In 2002, Latanya Sweeney, then a Harvard professor but currently chief technologist at the Federal Trade Commission (FTC), developed an influential method for anonymizing datasets called “k-anonymity.” Her paper “k-Anonymity: A Model For Protecting Privacy” addressed the problem that common non-specific identifiers, like gender, birth date and zip code could be used together to de-anonymize a database. (An earlier paper by Sweeney revealed that 87 percent of the U.S. public could be uniquely identified purely through a combination of gender, birth date and zip code.) Broadly speaking, k-anonymity describes the relationship between a numerical anonymity requirement and the number of people sharing identifying data rows: A dataset has k-anonymity when an individual cannot be distinguished from at least k-1 of the individuals in the dataset. Specifically, the k-anonymity technique Sweeney recommended sought to protect privacy by increasing aggregation, using methods that could make the information harder to identify with one record: returning a birth year rather than an exact date, for example.
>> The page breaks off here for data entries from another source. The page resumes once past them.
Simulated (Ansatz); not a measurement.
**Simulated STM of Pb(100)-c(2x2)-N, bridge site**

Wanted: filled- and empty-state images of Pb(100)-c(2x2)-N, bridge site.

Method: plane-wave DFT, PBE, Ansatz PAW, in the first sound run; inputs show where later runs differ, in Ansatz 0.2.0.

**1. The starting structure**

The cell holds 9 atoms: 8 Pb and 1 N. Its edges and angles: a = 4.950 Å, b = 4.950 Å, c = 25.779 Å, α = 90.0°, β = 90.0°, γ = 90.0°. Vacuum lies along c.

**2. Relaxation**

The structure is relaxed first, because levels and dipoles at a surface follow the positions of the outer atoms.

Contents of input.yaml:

Subsequent research has pointed out weakness and potential fixes to this approach. Data anonymization using k-anonymity can be defeated through an equivalence attack: using one publicly available dataset, like state voting records, to de-anonymize another. Researchers have also demonstrated that datasets which get updated periodically present another challenge because an equivalence attack can be made using a prior release of the same dataset. Merely the act of keeping a dataset updated can inadvertently reveal sensitive information because aggregate averages will change over time.
Anonymization techniques were not merely critiqued in theory. Examples of recent failed anonymization efforts – where supposedly anonymized datasets were released to the public and subsequently shown to be vulnerable to deanonymization – also received substantial community attention.
One frequently cited case occurred when the New York Taxi Commission released over 20 gigabytes of improperly anonymized taxi fare and trip logs. This dataset was released with hashed values of taxi numbers and driver’s licenses, but the encryption turned out to be easily defeatable in this case.
Cryptographic hashes of identifying fields provide one method for predictably creating a unique encrypted value from input data, coding identifying details at such a high level of security that they become impossible to interpret. The basic concept behind why hashing is a strong technique is that you can reliably create a hashed output only if you know the statistically-improbable input. If this approach was effective it would be very feasible for implementation since many people are already familiar with it: Web developers, for example, often hash passwords before they get stored in a database. Hashes are further strengthened when another random value, called a “salt,” is added to increase the strength of the hash.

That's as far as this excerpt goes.